HOA Blog :The Basics

Records Laws
December 15, 2008By Kelly G. Richardson

Dear Kelly:
I have a question that's been troubling me for about 2 years now.  Are HOA's subject to the California Public Records Act?  If they are not subject to this act, is there an equivalent one they are subject to?

A second question I have is regarding associations providing earthquake insurance coverage.  The CCR's make this optional in my association.  It has been provided in previous years, but in 2008, an announcement in the January newsletter said earthquake insurance is no longer provided by the Association.

Am I worrying over nothing with no association earthquake coverage?  Without this association coverage, would we all lose our homes because the association "loss assessment" would be so high the homeowners could not manage it in addition to paying for mortgages and living expenses while rebuilding?

Thanks for your input,
A.R.,
Anaheim Hills
 
Dear A.R.:
Common Interest Developments are private entities, and not subject to the Public Records laws.  However, there are three statutes in the Common Interest Development Act that provide for documents to be provided to members.  Civil Code Section 1365 describes a number of financial documents to be provided to all members each year.  Civil Code Section 1368 describes documents that an association must provide to members so they can pass them along to prospective purchasers.  Civil Code Section 1365.2 describes the rights of inspection of most (not all) association records.  All of these laws can be accessed on line through http://leginfo.ca.gov, the Legislature's official web site.
 
If you request documents under this latter statute, try to avoid overbroad or excessive requests.  Try to make your requests specific -- and don't ask for more than you really need to answer your question.
 
***
Regarding earthquake insurance coverage, some associations are required by their governing documents to have it.  If not so required, the decision is the board's.

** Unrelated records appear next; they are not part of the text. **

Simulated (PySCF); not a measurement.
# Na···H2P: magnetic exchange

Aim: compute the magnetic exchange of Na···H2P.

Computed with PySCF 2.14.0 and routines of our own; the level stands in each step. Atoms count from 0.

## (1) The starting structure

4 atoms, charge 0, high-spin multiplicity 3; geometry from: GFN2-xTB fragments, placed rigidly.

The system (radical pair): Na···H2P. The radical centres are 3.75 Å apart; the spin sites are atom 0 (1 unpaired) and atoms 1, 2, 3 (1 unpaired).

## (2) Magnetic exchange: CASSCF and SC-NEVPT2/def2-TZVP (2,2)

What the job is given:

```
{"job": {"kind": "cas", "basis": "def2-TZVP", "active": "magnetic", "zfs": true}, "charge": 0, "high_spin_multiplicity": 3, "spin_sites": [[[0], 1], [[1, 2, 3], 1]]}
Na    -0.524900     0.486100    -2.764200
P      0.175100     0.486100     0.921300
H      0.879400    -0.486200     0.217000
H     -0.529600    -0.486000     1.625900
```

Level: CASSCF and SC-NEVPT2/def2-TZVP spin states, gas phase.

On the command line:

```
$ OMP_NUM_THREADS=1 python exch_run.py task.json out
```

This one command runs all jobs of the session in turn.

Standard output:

Many associations have in recent years decided to forego earthquake insurance, due to its cost.  This decision has both pros and cons.  Attorneys will usually suggest associations have the insurance, because of the financial calamity that would otherwise occur if the buildings are heavily damaged.  After the 1994 Northridge quake, there were loans available to associations from the federal Small Business Administration for repairs, but they were not enough to pay for anything but minor damage.

Without the insurance, large repair assessments will be needed if a moderate to major earthquake damages the buildings.  The lack of such insurance should be disclosed to the members with the annual financial disclosures.